As the Federal Reserve pumps billions of dollars into the economy with the hope of stimulating job creation, Republican vice presidential nominee Paul Ryan said that the Fed is bailing out President Obama "at the expense of monetary policy."
The third round of quantitative easing, known in financial circles as QE3, will enable the Fed to purchase $40 billion of mortgage-backed securities on a monthly basis
"I'm not a fan of QE3. I wasn't a fan of QE2 either," Ryan, R-Wis., told Christian Broadcasting Network's David Brody in an interview conducted Friday but aired today. "In the long run it will do more harm than good but what this is, it's the Federal Reserve and the monetary policy trying to bail out the fact that we have terrible leadership on fiscal policy from President Obama."
Ryan said that savers and senior citizens living on fixed incomes "are losers" as a result of the Fed's move, and he said it "undermines the ultimate credibility of our currency" - something he called "a necessary pre-condition for economic growth."
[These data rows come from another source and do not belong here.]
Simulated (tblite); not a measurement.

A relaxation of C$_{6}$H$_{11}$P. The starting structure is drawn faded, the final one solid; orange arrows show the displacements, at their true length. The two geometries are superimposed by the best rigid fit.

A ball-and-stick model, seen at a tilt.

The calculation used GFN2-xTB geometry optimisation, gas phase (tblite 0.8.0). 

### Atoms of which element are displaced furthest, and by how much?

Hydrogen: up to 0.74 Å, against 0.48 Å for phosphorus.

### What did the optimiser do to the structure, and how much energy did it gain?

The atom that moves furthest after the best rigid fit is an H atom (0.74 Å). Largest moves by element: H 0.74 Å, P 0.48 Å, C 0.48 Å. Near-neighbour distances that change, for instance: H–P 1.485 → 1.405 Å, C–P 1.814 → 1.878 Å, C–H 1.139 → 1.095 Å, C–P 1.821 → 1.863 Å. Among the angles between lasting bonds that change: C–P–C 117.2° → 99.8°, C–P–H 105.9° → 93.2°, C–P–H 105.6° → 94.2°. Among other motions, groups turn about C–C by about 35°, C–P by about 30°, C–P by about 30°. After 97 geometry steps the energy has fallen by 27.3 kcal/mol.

"We have loose money already so it's not a question of having too tight of a monetary policy. We have exceptionally loose monetary policy," Ryan said. "What we don't have is White House leadership, Senate leadership on getting this debt under control, on getting tax reform, on cleaning up the regulatory system. We have really bad fiscal policy, it's crippling growth, it's why we have the highest poverty rates in a generation, it's why we have 23 million people out of work."
During a campaign stop in Pennsylvania on Saturday , Ryan also called the move "sugar-high economics."
Asked by Brody whether there was "political motivation" behind the nonpartisan Fed's move, Ryan, the chairman of the House Budget committee, declined to judge Fed chairman Ben Bernanke's motives behind the timing of the announcement.
"I don't think that's something that's appropriate to do from a perspective of a person in my position but I don't think it's a good idea to do this easing," Ryan said. "The Fed balance sheet is approaching around three trillion dollars. This kind of easing hurts savers, questions the credibility of our currency and I think ultimately the costs outweigh the benefits."
Ryan is on a three-state campaign swing today, stopping in Indianapolis, Ind. and Des Moines, Iowa before traveling to Bedford, Mass. later this evening.